The Commission also found that J.C. Penney had received only 1 day’s notice of the fact that the Board was going to take final action on its protest and that it was not until 5 minutes prior to the hearing that J.C. Penney learned that Keith’s recommended valuation of $6,815,860 had been changed. On the basis of the above factors, the Commission concluded:

The record in this case demonstrates that the County’s procedures for holding “protest” hearings pursuant to . . . Neb. Rev. Stat. § 77-1501, et seq. (Reissue 1996) are unreasonable and arbitrary. However, the record before the Commission supports [emphasis supplied] the assessed value of the subject property for tax year 1996. Therefore, the Commission must, and hereby does, conclude as a matter of law that the determination of the County that the assessed value of the subject property should be $8,685,000 for tax year 1996 was neither unreasonable nor arbitrary.

J.C. Penney then appealed to this court pursuant to Neb. Rev. Stat. § 77-5019 (Reissue 1996), and the Board cross-appealed.

ASSIGNMENTS OF ERROR

J.C. Penney argues that the Commission erred in (1) affirming the Board’s valuation because there was sufficient evidence presented that this valuation was either inflated or based upon a questionable application of valuation methods, (2) affirming the Board’s valuation by relying solely on one appraisal in a report prepared specifically to defend the Board’s decision, (3) failing to compel the production of information and additional evidence determined to be necessary to properly assess the valuation, and (4) failing to accurately assess the value of J.C. Penney’s property even though finding that the Board acted in an arbitrary and unreasonable manner. On cross-appeal, the *845Board argues that the Commission erred in finding that the procedures employed by the county for holding hearings on protests filed pursuant to § 77-1502 were unreasonable and arbitrary.

STANDARD OF REVIEW

Our review of a final decision of the Commission is for error on the record of the Commission. § 77-5019(5). When reviewing an order for errors appearing on the record, an appellate court’s inquiry is whether the decision conforms to the law, is supported by competent evidence, and is neither arbitrary, capricious, nor unreasonable. In re Conservatorship of Estate of Marsh, 5 Neb. App. 899, 566 N.W.2d 783 (1997).

ANALYSIS

Commission’s Standard of Review.

We first briefly discuss the Commission’s standard of review of an appeal from a decision of a county board of equalization. In its decision on the matter in the instant case, the Commission discussed, but did not actually pronounce, what it thought was its standard of review. The Commission stated:

The Tax Equalization and Review Commission is not a court. The Commission was created pursuant to state law to provide for an accessible and affordable system of review of valuation decisions. Under such circumstances, applying the standard devised by the Nebraska Supreme Court to the Commission would be presumptuous and ill-advised.
Therefore, the Commission must adopt a standard applicable to cases it hears and decides. This standard must be in keeping with the precept that tax laws are to be strictly construed, and construed in the light most favorable to the taxpayer. [Citations omitted.] In determining that standard, resort must be made to the language of the statute. The Nebraska Supreme Court has often held that statutory construction is a simple task. The Court has held “In construing a statute, it is presumed that the Legislature intended a sensible rather than an absurd result. . . [.] Statutory Language is to be given its plain and ordinary meaning. . . .”
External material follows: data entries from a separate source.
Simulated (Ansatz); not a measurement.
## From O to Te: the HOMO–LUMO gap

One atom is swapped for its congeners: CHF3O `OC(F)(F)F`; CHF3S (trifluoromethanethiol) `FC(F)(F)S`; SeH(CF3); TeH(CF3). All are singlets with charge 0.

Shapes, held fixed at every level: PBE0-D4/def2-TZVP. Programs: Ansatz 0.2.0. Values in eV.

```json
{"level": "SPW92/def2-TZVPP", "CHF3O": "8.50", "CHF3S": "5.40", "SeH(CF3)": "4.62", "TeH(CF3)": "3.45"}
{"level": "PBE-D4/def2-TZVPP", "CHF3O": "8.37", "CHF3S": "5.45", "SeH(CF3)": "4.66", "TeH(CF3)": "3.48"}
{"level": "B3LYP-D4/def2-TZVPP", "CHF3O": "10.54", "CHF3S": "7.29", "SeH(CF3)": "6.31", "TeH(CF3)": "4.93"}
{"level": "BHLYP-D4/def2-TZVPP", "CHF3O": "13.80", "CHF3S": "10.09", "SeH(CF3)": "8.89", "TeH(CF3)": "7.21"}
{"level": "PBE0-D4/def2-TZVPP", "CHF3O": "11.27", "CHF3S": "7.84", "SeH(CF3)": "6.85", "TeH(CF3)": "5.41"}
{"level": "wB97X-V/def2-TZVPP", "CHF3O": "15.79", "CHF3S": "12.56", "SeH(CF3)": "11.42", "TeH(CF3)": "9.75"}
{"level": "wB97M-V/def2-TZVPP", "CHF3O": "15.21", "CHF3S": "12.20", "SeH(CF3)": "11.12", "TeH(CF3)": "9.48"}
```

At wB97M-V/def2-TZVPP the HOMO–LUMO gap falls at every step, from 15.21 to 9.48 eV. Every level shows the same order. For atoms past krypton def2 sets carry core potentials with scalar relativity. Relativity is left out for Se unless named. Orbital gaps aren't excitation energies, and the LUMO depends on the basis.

*846There is a lack of authority for some of what the Commission said, but, in any event, Neb. Rev. Stat. § 77-1511 (Reissue 1996) explicitly provides that the Commission shall hear appeals from a county board of equalization “as in equity and without a jury and determine anew all questions raised before the county board of equalization which relate to the liability of the property to assessment, or the amount thereof.” Section 77-1511 further provides that the Commission shall affirm the action taken by a county board of equalization unless evidence is adduced establishing that the action of the board was unreasonable or arbitrary, or unless evidence is adduced establishing that the property of the taxpayer is assessed too low.

In Harrison Square v. Sarpy Cty. Bd. of Equal., ante p. 454, 574 N.W.2d 180 (1998), we recognized § 77-1511 as setting forth the Commission’s standard of review. Thus, despite the Commission’s apparent uncertainty about its standard of review, we think the law is clear. The Commission is directed to the above statutory language.

Failure of Commission to Compel Production of Information.

J.C. Penney argues that the Commission erred by failing to compel the production of information and additional evidence determined by the Commission to be necessary to properly assess the valuation of J.C. Penney’s property. The Commission was critical of the evidence offered by J.C. Penney. Under the subheading “Taxpayer’s Evidence,” the Commission said:

Exhibit one shows lease data for J. C. Penney stores which are located in Kansas, Oklahoma, Nebraska and Iowa. However, the record does not establish that these stores are anchor stores in a super regional center, the demographics of the towns, market information, etc. This information is essential in order to determine whether these stores are comparable to the subject property. Exhibit four consists of assessments for J. C. Penney stores located in five midwestern states. However, “assessed value” is meaningless without information regarding the real property tax laws of the states of Kansas, Iowa, and Colorado. That information is therefore of no assistance. Furthermore, the information regarding *847the assessments in Kearney and Omaha is likewise of little value, since the Taxpayer did not make the indicated levels of value for those cities part of the record, and further did not request the Commission to take notice of that information. Finally, no evidence was presented to establish the quality, condition, or income for those properties.

The Commission’s observations about the shortcomings of J.C. Penney’s proof are on target.

J.C. Penney alleges that the Commission had a mandatory duty stemming from Neb. Rev. Stat. § 77-5007 (Reissue 1996) to order the submission of information and documentation regarding the shortcomings it recited in J.C. Penney’s proof.

Section 77-5007 provides in pertinent part: “The commission has the power and duty to hear and determine appeals of: (1) Decisions of any county board of equalization equalizing the value of individual tracts, lots, or parcels of real property so that all real property is assessed uniformly and proportionately.” From this language, J.C. Penney reasons that the Commission has “an affirmative duty to determine the proper valuation of the property, and if necessary to employ its statutory powers to compel the production of all evidence needed to make that determination.” Brief for appellant at 27. As support for that conclusion, J.C. Penney quotes the language of Neb. Rev. Stat. § 77-5014 (Reissue 1996) that the Commission “ ‘shall take evidence and otherwise conduct the appeal as provided in sections 77-5015 to 77-5019.’ ” Brief for appellant at 28. Finally, J.C. Penney notes Neb. Rev. Stat. § 77-5016(3) (Reissue 1996), which requires in part that in appeals to the Commission, “[a]ll evidence including records and documents in the possession of the commission of which it desires to avail itself shall be offered and made a part of the record in the case.”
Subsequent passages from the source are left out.